26 Nov / Black Forest by Valérie Mréjen, translated by Katie Shireen Assef [in Library Journal]
This English-language debut from French writer/filmmaker Valérie Mréjen opens with a nameless suicide: a man “decides he’s old enough” and replaces the disco ball with rope. The story, however, begins with a divorced father who determines that his children are lacking suitable New Year’s Eve party attire and stops by his ex-wife’s apartment for proper clothing. Upon arrival, two of the siblings discover their mother’s corpse in bed. The older daughter, who was at the hairdresser with the stepmother, must hear the tragic news separately.
In the decades that follow, this daughter will reach, then surpass, her mother’s age at her death (38). Those moments of the daughter’s life – memories, observances, regrets, especially her impossible “what-if” daydreams with a mother-still-living – provide the skeletal narrative, interrupted by seemingly unrelated instances of additional deaths. For those who survive, death remains an ever-present, relentlessly recurring part of … well, life.

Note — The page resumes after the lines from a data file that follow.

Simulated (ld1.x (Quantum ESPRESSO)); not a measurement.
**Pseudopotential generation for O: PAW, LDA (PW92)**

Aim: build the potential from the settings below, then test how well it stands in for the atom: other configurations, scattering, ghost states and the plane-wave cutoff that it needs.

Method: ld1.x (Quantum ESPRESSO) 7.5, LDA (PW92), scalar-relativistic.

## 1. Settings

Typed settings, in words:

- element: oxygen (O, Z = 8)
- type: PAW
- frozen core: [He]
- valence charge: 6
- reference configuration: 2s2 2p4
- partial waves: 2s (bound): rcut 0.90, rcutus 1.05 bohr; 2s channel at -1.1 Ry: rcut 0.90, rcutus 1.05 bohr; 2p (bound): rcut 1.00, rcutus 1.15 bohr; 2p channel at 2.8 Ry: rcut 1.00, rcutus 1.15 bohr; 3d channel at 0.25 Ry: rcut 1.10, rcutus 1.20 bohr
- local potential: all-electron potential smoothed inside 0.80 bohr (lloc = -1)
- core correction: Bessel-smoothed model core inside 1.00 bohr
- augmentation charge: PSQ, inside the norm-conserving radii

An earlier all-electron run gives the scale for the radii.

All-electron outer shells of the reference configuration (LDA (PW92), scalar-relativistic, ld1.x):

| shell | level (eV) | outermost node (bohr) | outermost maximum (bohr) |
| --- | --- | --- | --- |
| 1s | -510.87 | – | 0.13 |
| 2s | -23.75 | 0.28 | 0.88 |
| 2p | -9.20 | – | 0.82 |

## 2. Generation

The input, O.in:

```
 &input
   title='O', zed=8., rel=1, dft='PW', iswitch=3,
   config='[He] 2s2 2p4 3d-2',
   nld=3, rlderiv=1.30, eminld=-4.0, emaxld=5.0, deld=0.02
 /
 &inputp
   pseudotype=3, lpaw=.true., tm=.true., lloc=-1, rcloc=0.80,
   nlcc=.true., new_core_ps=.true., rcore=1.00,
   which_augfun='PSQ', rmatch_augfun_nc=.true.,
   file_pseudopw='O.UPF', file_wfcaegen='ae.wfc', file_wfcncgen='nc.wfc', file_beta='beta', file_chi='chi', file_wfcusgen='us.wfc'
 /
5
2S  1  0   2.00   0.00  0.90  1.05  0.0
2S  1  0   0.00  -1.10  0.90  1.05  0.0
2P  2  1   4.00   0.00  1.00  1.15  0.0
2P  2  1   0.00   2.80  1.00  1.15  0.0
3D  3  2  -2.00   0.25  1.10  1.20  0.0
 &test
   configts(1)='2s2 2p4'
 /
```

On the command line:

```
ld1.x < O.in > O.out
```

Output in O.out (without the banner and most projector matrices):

In language that’s laconic and concise, Mréjen writes affectingly without emotional entanglement – “her aim is not to eulogize but to describe, to enumerate, to record,” writes Katie Shireen Assef (making her full-length translation debut) in her elucidating ending commentary.
Verdict: While the novel is “certainly not for members of the cult of the carefree,” as Assef wryly notes, internationally-savvy seekers will undoubtedly be intrigued.